The Chicago Bears don’t think they are going to be good in 2022. Teams that think they’re going to be good don’t sell off Khalil Mack for (essentially) future cap space. Teams that think they’re going to be good don’t enter a season with 3/5 of their offensive line unsettled. Teams that think they’re going to be good don’t balk at just about every available free agent, including several at positions of extreme need. The Bears don’t think they’re going to be good in 2022 because being good in 2022 is not essential to this new leadership.
Rebuilds are a weird discussion in the NFL. In baseball, a rebuild requires selling off every viable commodity and losing for a decade while stockpiling draft picks and minor league assets. In the NBA, there are teams with multiple superstars and teams without them; everyone else is irrelevant. In hockey…I don’t know anything about hockey. There’s something with a forecheck I think?
In the NFL, rebuilds don’t exist. There are teams with top-level quarterbacks and teams without them. The teams with them are relevant each and every season and the Bears believe Justin Fields will get there. They do not believe, however, that he’s there right now. (And no one watching the 2021 tape would objectively disagree.)
When it comes to the roster around the quarterback, and when there is turnover at the head coach/GM positions, it takes no more than a single off-season to dump men and money and start the whole program over. Poles and Flus have followed a repeatable template, specifically one engaged by the regime running things in Buffalo currently.
But next season will be Fields’ third in the league and second in the system. No more excuses.
Next off-season the Bears will be loaded with cap space, chock full of draft picks and operating with endless roster flexibility. No more excuses.
The Bears are not going to be good in 2022 and that will be understandable. But the excuses end entirely in 2023. The new leadership will have had two drafts. They will have had two full off-seasons with the quarterback. They will have had the economic flexibility to craft the roster in their image. And while they took over a franchise that hadn’t won a playoff game in many-a-moon, the cupboard was not entirely bare when they arrived.

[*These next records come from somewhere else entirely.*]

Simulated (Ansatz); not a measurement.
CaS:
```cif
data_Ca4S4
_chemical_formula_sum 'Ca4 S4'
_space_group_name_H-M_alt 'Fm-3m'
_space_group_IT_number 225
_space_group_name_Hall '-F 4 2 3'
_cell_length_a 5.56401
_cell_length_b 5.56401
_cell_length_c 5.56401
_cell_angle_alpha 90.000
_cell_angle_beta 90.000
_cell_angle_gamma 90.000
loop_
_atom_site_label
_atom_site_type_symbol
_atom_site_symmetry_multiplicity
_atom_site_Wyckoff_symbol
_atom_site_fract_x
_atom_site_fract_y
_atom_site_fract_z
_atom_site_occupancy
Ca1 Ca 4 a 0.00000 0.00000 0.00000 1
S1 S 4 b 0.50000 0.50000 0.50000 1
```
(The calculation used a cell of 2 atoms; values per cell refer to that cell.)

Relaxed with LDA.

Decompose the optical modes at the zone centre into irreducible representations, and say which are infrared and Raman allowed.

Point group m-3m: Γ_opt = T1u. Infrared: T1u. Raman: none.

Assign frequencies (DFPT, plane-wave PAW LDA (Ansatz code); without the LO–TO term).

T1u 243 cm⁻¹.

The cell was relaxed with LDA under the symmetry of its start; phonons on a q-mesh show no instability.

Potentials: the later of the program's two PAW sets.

If the 2023 Bears aren’t competing for January football, questions can again be seriously asked about the men in charge of football operations in Chicago, including the quarterback. But in the meantime, we will all try and find minor joys in a season replete with minor expectations. This team needs to play hard. They need to play fast. They need to display, on Sundays and not Thursdays, they are a well-coached group. They need to show fight, even when they are undermanned talent-wise. And perhaps most importantly, they need to provide entertainment to a fan base tired of being bored to death when they turn on their televisions to watch Chicago Bears football.
After all the mediocrity, that’s not too much to ask from 2022. In 2023, we’ll all expect much, much more.